Thursday, April 23, 2015

Who Really Created the First Flag? Betsy Ross, George Washington, or Francis Hopkinson?

Betsy Ross
 (from The History of the First
United States Flag
, 1878)
Betsy Ross is as American as mom, apple pie, and Chevrolet, but is she for real? What would you say if I told you 99.9 percent of Americans never heard of Betsy Ross before 1870?

It’s true.

Elizabeth Ross was an obscure Philadelphia upholsterer and sometimes flag maker, until her grandson, William Canby presented a paper before the Pennsylvania Historical Society in 1870. The nation was gearing up for the bicentennial celebration when Canby decided to share his grandmother’s story with the world. And, it was just what the nation needed at that time—a female hero.

As it turns out, Betsy Ross wasn’t just a flag maker. She was a storyteller, too. And the story she shared with her children and grandchildren was a whopper that they would never forget.

Here’s the story as Canby tells it.

Somewhere between May 23rd and June 7th, 1777 three members of the Congressional Flag Committee visited Betsy Ross in her upholstery shop on Arch Street in Philadelphia. The committee members included George Washington, Robert Morris, and Colonel George Ross (a member of the Continental Congress, and an uncle of her late husband).

The three men were on a mission to create the new nation’s first official flag, and George Washington himself asked Betsy Ross to make it. The committee already had a design in mind, and showed it to Betsy to get her input.

According to Canby, Betsy replied that “she could try” to make it, but first she had a few suggestions to make it even better. The original design was unsymmetrical, so Betsy suggested a few changes, the most important of which was using a five pointed star instead of the six pointed star designated by the Committee. When questioned about the difficulty of making a five pointed star, Betsy grabbed her shears and quickly cut a five pointed star.

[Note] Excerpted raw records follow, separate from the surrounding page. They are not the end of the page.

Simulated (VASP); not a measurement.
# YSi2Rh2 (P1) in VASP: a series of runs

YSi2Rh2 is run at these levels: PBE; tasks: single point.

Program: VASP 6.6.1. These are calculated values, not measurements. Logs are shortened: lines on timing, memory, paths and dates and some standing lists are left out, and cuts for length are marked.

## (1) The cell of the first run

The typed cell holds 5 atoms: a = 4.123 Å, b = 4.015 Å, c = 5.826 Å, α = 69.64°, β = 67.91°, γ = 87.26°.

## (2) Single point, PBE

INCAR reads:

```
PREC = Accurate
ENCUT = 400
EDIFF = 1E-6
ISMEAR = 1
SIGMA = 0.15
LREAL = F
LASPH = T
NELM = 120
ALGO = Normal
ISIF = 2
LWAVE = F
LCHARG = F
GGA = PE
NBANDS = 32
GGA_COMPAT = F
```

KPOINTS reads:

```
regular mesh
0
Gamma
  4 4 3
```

The Committee was impressed and retired to a back room of the crowded upholstery shop to mull over the new design. George Washington himself took charge and drew the new design taking pains to get it just right.

When Washington finished sketching the new flag the members of the Committee hurried off to have a local artist, William Barrett, make a painting for Betsy to work from. Betsy scurried off to visit a local warship so she could examine the ship’s colors and see how they were made.

Betsy Ross Creating Flag (1910 postcard image)
When the painting was done, the Committee members brought it back to Betsy, and she quickly made the new flag. It was accepted the next day, and according to the story, Colonel Ross gave Betsy one hundred pounds to get started making all the flags she could crank out.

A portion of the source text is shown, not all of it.